Firoz Cachalia, the Acting Minister of Police. (Photo: South African Police Service / Facebook).
When Senzo Mchunu, the beleaguered minister of police, ordered in December 2024 that the police’s special task force for political murders in KwaZulu-Natal should be disbanded, this meant that 63 political murder cases were left unsolved.
Prof. Firoz Cachalia, the Acting Minister of Police, provided this figure in response to a recent parliamentary question from the uMkhonto weSizwe party (MKP).
Wesley Douglas, an MKP MP, asked Cachalia to provide him with the total number of unsolved political murder cases since 2011.
In response, Cachalia confirmed that a total of 56 cases of murder, four cases of attempted murder, two cases of conspiracy to commit murder and one case of defeating justice are still unsolved.
The minister also indicated that since 2011, 85 convictions have been secured in cases of political murder, as assigned to the police’s task force for political murders in KwaZulu-Natal.
The convictions ultimately resulted in 37 defendants being sentenced to life imprisonment and 14 others being sentenced to between 14 and 135 years in prison.

Senzo Mchunu, Minister of Police. (Photo: GCIS)
Yet on 31 December 2024, Mchunu wrote in the much-discussed dissolution letter that the special task force for political murders in KwaZulu-Natal “does not add any value to policing in South Africa” and ordered that the task force be disbanded.
Mchunu is accused of political interference in police investigations – and in particular the investigations into political murders.

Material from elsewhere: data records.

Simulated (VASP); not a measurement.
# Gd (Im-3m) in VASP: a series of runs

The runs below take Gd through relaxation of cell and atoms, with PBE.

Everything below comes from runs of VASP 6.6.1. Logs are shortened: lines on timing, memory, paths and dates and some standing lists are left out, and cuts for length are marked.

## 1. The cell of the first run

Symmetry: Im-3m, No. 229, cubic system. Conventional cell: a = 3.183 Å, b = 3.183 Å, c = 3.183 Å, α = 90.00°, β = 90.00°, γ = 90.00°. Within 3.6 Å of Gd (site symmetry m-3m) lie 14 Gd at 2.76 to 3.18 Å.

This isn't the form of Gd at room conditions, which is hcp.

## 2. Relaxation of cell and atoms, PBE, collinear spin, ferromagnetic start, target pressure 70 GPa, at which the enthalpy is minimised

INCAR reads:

Lt. Gen. Nhlanhla Mkhwanazi, the KwaZulu-Natal police commissioner, recently testified before the parliamentary ad hoc committee that Mchunu was “hijacked” when he gave the order that the task force should be disbanded.
The ad hoc committee was set up in July last year to investigate Mkhwanazi’s allegations about political interference in police investigations, in particular the investigations into political murders, separately from the Madlanga Commission of Inquiry.
The committee has since concluded its investigation.
The Madlanga Commission’s work continues.